A waitress at The Brown Derby restaurant in Hollywood, Mary Evans (Constance Bennett) serves the very famous and very inebriated director Max Carey (Lowell Sherman). Being a wannabe actress, Evans gets into his good graces, and he arranges for her to have a bit part in his current film. After a stalled start, this performance impresses the heads of the studio so much that they make her a star. But Hollywood has other trick up its sleeve, not all of them nice.
It's widely believe that this film was the inspiration for the original A Star is Born (and, by default, its many remakes). It manages to stand up on its own, however, thanks to a good cast and plenty of realist behind the scenes looks at how Hollywood works. There are meetings with yes men, a wedding that gets chaotically mobbed with fans, paparazzi with flashbulbs, and of course, studio scenes, including an indoor rain shower created with sprinklers and fire hoses!

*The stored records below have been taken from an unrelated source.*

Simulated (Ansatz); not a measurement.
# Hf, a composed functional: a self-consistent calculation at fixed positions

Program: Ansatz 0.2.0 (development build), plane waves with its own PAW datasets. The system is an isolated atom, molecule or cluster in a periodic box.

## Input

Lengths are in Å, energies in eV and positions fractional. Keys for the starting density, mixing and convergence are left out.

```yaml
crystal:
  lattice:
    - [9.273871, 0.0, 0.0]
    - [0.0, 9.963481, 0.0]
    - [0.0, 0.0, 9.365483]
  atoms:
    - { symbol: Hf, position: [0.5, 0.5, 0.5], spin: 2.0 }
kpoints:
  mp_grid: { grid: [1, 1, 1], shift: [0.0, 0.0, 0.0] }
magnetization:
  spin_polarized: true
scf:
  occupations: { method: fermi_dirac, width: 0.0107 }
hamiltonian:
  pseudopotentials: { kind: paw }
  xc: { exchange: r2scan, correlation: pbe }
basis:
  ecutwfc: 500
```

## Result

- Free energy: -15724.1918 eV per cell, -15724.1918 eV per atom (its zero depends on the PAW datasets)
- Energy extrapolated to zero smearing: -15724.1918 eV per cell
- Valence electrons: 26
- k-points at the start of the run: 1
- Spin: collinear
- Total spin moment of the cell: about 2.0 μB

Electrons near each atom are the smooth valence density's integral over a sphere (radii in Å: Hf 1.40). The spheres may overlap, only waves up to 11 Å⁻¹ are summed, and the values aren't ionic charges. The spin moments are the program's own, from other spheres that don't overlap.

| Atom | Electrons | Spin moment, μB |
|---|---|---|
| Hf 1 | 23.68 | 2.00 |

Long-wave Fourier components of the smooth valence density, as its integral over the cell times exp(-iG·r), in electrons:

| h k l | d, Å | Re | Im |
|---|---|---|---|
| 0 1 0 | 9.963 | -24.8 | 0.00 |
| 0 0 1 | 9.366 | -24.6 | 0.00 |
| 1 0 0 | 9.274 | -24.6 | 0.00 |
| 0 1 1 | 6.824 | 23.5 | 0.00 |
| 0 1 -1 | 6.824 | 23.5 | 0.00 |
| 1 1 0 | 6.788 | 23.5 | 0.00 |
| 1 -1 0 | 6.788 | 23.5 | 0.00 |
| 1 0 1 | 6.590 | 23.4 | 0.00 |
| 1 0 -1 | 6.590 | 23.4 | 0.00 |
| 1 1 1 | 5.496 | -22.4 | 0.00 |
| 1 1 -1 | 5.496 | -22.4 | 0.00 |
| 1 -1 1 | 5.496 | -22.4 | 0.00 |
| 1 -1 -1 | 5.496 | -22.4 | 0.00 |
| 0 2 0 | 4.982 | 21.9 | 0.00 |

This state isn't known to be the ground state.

A special highlight is Sherman's performance as the director whose career goes into decline as Bennett's rises. In real life, Sherman was a director along with being an actor, so his few scenes behind the camera have a special sort of authenticity. Sherman also shares very good platonicly fond chemistry with Bennett, and is both amusing and moving as a troubled mentor who is unable to give himself the leg up that his star received on her way to success.